ESG Litigation/Disputes
It can be expected that the pace of ESG-related litigation will continue to grow amid increasing interest in companies’ ESG performance and higher expectations from stakeholders regarding ESG matters. Such litigation is likely to cover a broad and growing range of ESG factors, including climate change — which has thus far taken centre stage and will likely remain a key theme, particularly in relation to companies in heavy emitting industries.
As noted above, supply chain issues, especially given ongoing legislative developments in the US and EU, are likely to play a growing role in non-climate change related ESG litigation, and greenwashing claims both from regulators and private stakeholders may increase as green marketing and ESG commitments become ever more important to consumers and investors. Climate change litigation may also continue to grow in scope, as public and private entities providing the financing of highly emitting companies and/or infrastructure projects face increased scrutiny in relation to their role in such activities, and whether it aligns with their publicly stated commitments.
In addition, given the notable successes of 2021 in relation to the climate-related proxy battles, we expect to see more such campaigns wages over the course of 2022, with activist investors seeking to impact the ESG-related policies of high emitting companies through shareholder action.
Boards and senior management may wish to continue to develop their ESG strategies and look at mitigation measures and stakeholder engagement strategies to seek to address ESG litigation risk.
Cop27
COP26, held in Glasgow in November 2021, was met with mixed reviews as to its success in achieving progress towards limiting global temperature increases to acceptable levels, with the resulting Glasgow Climate Pact (the Pact) establishing a number of new commitments by parties (see our blog post on our key takeaways from being on the ground in Glasgow).

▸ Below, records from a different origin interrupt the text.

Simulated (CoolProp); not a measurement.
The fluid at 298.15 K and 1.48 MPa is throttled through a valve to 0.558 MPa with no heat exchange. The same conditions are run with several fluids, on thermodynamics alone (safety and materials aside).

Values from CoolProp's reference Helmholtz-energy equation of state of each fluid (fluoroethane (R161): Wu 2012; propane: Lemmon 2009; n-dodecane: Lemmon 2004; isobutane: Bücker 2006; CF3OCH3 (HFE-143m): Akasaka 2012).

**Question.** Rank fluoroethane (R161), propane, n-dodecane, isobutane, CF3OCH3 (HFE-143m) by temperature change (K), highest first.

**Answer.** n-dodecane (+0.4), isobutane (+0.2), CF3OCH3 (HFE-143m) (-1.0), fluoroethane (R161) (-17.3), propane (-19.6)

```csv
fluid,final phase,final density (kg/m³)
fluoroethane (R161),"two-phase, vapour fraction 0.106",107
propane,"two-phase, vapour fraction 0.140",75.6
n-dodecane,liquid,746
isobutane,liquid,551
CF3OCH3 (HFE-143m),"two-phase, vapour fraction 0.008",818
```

Perhaps most significantly for the purposes of 2022, parties to the Pact agreed to submit updated or revised Nationally Determined Contributions (NDCs) ahead of COP27 (which will take place in Egypt in November 2022). NDCs outline the efforts by each party to reduce national emissions and adapt to the impacts of climate change. The timeframe for updated NDCs is shorter than envisioned under the Paris Agreement, and the Pact requested that parties’ targets in their NDCs be strengthened, signalling the increasing efforts in accelerating the pace of the transition.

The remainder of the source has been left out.